Royal Marines operating in Afghanistan have complained about the performance of standard SA80 assault rifles identifying several areas for improvement, military news portal Defence IQ has said.
Despite evolving greatly since its first introduction to British Armed Forces, the SA80 has been described as not particularly well suited to the needs of specialised forces likely to engage at close quarters, according to Defence IQ.
Some of the insiders have pointed to the rifle's 5.56 mm calibre ammunition as being too small to effectively defeat a target with a single round and occasionally leading to the soldier ending up exposed to the attack from wounded insurgents.
Apart from that, the riffle’s "rattle" has been said to make covert operations virtually impossible and its predisposition to get clogged with dust frequently requires the gun to be wrapped by duct tape.

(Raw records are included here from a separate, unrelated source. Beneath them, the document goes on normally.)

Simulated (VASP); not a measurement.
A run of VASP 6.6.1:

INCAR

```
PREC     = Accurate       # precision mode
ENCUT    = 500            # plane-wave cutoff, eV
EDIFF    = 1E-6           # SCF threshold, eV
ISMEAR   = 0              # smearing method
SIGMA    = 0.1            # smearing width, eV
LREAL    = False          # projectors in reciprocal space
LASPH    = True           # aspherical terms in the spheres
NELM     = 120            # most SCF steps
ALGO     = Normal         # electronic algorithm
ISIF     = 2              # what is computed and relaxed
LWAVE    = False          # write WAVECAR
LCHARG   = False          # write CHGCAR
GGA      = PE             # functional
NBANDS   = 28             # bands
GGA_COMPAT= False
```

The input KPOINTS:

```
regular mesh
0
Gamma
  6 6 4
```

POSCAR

The news portal claims a source explained that today's commandos would probably prefer a 7.62 mm rifle familiar to Special Forces. The problem, however, is that such guns, capable of switching to a short-barrel mode, currently available only to one or two troops per section, are themselves underperforming due to an inadequate magazine.
"The weight versus the rounds isn't really an issue. A twenty round magazine weighs exactly the same as a thirty round magazine for the SA80, so that's a trade-off they're willing to make,” said a source. “Twenty rounds in that sharpshooter is not enough, especially at close-quarters. That's a massive limitation of that weapon system."
The insiders have said that equipment’s performance is rarely discussed with members of the Royal Marines and the managers barely ask for feedback regarding newly introduced weapons and devices.
The recent revelation comes ahead of the Infantry Weapons conference hosted by Defence IQ that will be held in London at the end of September. The meeting of top industry specialists and senior military weapons systems representatives from the whole of Europe will be assessing how such issues affect the effectiveness of global military forces.